The construction industry, devastated in the housing crash the previous decade, has struggled to keep pace, and median home prices in metro Denver have doubled, one of the biggest gains in the nation. As Denver-area homes became less affordable, buyers moved up and down Interstate 25, making Fort Collins and Colorado Springs some of the hottest housing markets in the country.
In Denver, developers snapped up land and scraped off old homes and buildings to make room for luxury apartment buildings and row homes. Many long-time residents of Denver’s older and poorer neighborhoods have been dislocated, contributing to concerns about gentrification that weighed heavily in the last city election.
— Aldo Svaldi
Aurora theater shooting
Colorado remembers their names: Jonathan Blunk, A.J. Boik, Jesse Childress, Gordon Cowden, Jessica Ghawi, John Thomas Larimer, Matt McQuinn, Micayla Medek, Veronica Moser-Sullivan, Alex Matthew Sullivan, Alex Teves and Rebecca Ann Wingo.
Those are the 12 people killed on July 20, 2012, when a gunman opened fire in a crowded movie theater during a midnight screening of the Batman movie “The Dark Knight Rises.” Another 70 people were wounded in the killing spree that happened in a decade that witnessed some of the deadliest mass shootings in modern U.S. history.
A jury found the killer guilty of murder in 2015, but spared him from the death penalty.
The shooting would have significant political ramifications in Colorado. State lawmakers passed a ban on large-capacity ammunition magazines and approved mandatory background checks for private and online gun sales. Those laws continue to be controversial and challenged by gun rights groups. Tom Sullivan, the father of Alex Sullivan, who was killed inside the theater, was elected in 2018 to the Colorado House of Representatives.
— Noelle Phillips
Advancements in equality
Hours after the 10th U.S. Circuit Court of Appeals overturned Utah’s ban on gay marriage in June 2014, Boulder County Clerk and Recorder Hillary Hall began issuing marriage licenses to same-sex couples in defiance of then-Colorado Attorney General John Suthers. Suthers failed to stop Hall, and pretty soon, Denver and Pueblo counties began issuing licenses to same-sex couples.

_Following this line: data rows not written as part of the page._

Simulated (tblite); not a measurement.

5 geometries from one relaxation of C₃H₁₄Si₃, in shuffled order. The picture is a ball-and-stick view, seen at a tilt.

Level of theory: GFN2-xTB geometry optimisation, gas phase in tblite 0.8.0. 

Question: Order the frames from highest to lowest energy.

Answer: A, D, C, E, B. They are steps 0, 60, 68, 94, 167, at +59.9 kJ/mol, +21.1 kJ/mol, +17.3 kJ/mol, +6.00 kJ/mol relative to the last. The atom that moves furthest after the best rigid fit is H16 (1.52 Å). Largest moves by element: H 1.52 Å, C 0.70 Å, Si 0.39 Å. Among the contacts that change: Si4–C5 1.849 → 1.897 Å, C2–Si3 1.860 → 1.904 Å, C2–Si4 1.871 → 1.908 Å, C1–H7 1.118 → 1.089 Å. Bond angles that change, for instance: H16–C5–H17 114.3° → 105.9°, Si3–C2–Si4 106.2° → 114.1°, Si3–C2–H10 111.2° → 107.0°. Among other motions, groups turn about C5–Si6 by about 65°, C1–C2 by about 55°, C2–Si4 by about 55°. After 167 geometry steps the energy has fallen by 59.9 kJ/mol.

In July 2014, the Colorado Supreme Court ordered Boulder County to stop issuing marriage licenses to same-sex couples. But by October of that year, the state high court legalized gay marriage across Colorado — and the U.S. Supreme Court followed suit in 2015.
RELATED: The Denver Post’s best long reads of 2019 that are worth your time
Same-sex marriage became part of the normal fabric of the community. In 2018, Coloradans elected Jared Polis, the country’s first openly gay governor, and welcomed First Gentleman Marlon Reis into the governor’s mansion.
The fight over a balance between LGBTQ rights and religious freedoms dragged on. In 2012, Masterpiece Cakeshop owner Jack Phillips refused to bake a wedding cake for Charlie Craig and David Mullins. The couple sued, and the case eventually went all the way to the U.S. Supreme Court, which ruled in Phillips’ favor, saying the Colorado Civil Rights Commission failed to act as a neutral party in the dispute.
— Noelle Phillips
Marijuana legalization
Stoners everywhere celebrated in 2012 when Colorado voters blazed the trail for legal recreational marijuana. Colorado not only became the first state to legalize pot, but it became the only place in the world with such a liberal policy on pot sales.
Since Amendment 64 passed in 2012, Colorado businesses have sold more than $6 billion worth of weed and related products, and the state has collected more than $1 billion in tax revenue.
Thirty-three states and the District of Columbia have followed Colorado’s lead.
Being a trailblazer, though, means being the first to encounter big questions: Just how much THC should be in one serving of an edible; how should pesticides be regulated; does legal weed mean a spike in traffic deaths; where can businesses deposit their money. Meanwhile, the federal government still says marijuana is illegal.
— Noelle Phillips
Transportation growing pains
With the addition of nearly 800,000 newcomers to the state, government planners had to figure out a way to keep them moving. Officials turned to rail, toll roads and more airport gates to alleviate congestion, and they found controversy at almost every turn.
An express toll lane on U.S. 36 opened in March 2016 between Denver and Boulder, and a toll lane is under construction on a heavily traveled stretch of Interstate 25 just south of Castle Rock known as The Gap.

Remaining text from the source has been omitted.